From Where We Are

Is springtime dating app romance in the air, or are USC students over swiping culture?

Students share their frustrations with dating apps and the search for real connections.

A photo of rose bouquets
Roses are displayed at a flower shop on Valentine's Day in Vilnius, Lithuania. (Photo courtesy of AP Photo/Mindaugas Kulbis)

Dating apps have been around for over a decade now, and they’re still as popular as ever. Tinder, Hinge, and Bumble reign supreme as the top dating apps, and since 2019, three in ten U.S. adults have reported using them. That number jumps to almost six in ten for unmarried adults under 50.

But just because people are using them doesn’t mean they actually like them.

As spring began to blossom at USC, students chimed in on how they feel about swiping for love versus meeting people the old-fashioned way, face to face.

Anika Park, a sophomore art major, said dating apps have not been the best way for her to make meaningful connections.

“When I did...have dating apps, like it felt like a game to me, like it didn’t feel real, in a sense, because, you know, you’re just like, swiping on these, like profiles,” Park said. “It almost felt like a game to me... Then we match. And like... this is real, you know?”

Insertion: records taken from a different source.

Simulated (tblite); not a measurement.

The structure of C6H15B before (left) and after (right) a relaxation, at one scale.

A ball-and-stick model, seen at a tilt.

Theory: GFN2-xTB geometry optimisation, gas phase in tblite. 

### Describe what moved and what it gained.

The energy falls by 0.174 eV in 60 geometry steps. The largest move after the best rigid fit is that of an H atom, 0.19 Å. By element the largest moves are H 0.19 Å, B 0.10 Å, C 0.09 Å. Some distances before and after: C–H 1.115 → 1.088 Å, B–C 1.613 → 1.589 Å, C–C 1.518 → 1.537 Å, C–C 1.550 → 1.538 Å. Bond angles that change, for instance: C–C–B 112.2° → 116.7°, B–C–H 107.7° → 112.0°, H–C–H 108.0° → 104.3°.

Park said she has also noticed a pattern among users that makes dating feel like a cycle—one where people keep swiping because they believe there’s always a better option out there.

“Serial daters is a good way to put it...even if they do date, I feel like they don’t really last long and they like immediately go to the dating apps again and try to find someone else, which is like, fine. I’m not judging anyone who does it,” she said, “but I feel like dating apps has like, enabled people to do it a lot more often.”

Senior business major Elizabeth Phillips shared a similar sentiment, saying the endless cycle of swiping and short-lived connections eventually led her to delete dating apps altogether.

“I deleted them because I kind of got tired of having the same introduction conversation with people and the same get-to-know-you kind of phase of the conversation, and I found that boring, or I found people to just say one-line responses to things,” Phillips said.

She said talking to people on dating apps didn’t feet that genuine, and frankly a bit boring.

“It was just the same, ‘Hi. How are you? What did you do today?’ Every single day?,” Phillips said. “And it kind of got repetitive, and didn’t feel like a good use of my time.”

Asked whether they’d rather meet someone online or in person, those interviewed said they’d prefer in person. But when it came to whether online dating has changed how our generation approaches relationships, opinions were a little more divided.

Park described how online dating has contributed to a non-serious hookup dating culture.

“I have friends who are still dating people who... they have met from online,” she said. “But also, you know, I feel like there is this notion of...kind of like speed dating, in a sense, when you meet people online, where it’s like, it’s not committed,” she said. “I feel like most people just get to the talking stage rather than really dating. Or people use it for hookups a lot of times too.”

Phillips believes dating apps have made people more hesitant to engage in real-life interactions, creating a reliance on virtual connections.

“People are more reliant on them,” she said. “They don’t think that they need to like interact in real life, like I think if we didn’t have dating apps, people would go up to strangers more often than having dating apps. So I think it has changed it for worse.”

Not everyone sees online dating as a negative, though. Thomas Plotts, a junior, pointed out that dating apps can be beneficial, especially for those with demanding schedules or for people who find approaching strangers intimidating.

“If you’re working...and you’re not, like, going out to a bar or something, it’s difficult to meet someone, and so, you know, it that kind of,...makes it easier, maybe,” Plotts said. “If someone has trouble... going up to someone on a bar, (this) makes it easier for them. And so I think just ease of access.”

At the same time, he added, “because...a lot more people are using dating apps, maybe people aren’t as good at, you know, meeting people at bars,” he said.

So the question remains: are dating apps are a necessary tool in the modern dating world, or are they making it harder for people to connect in real life? Whether you’re a hopeless romantic or a serial swiper, one thing is clear: love isn’t getting any less complicated.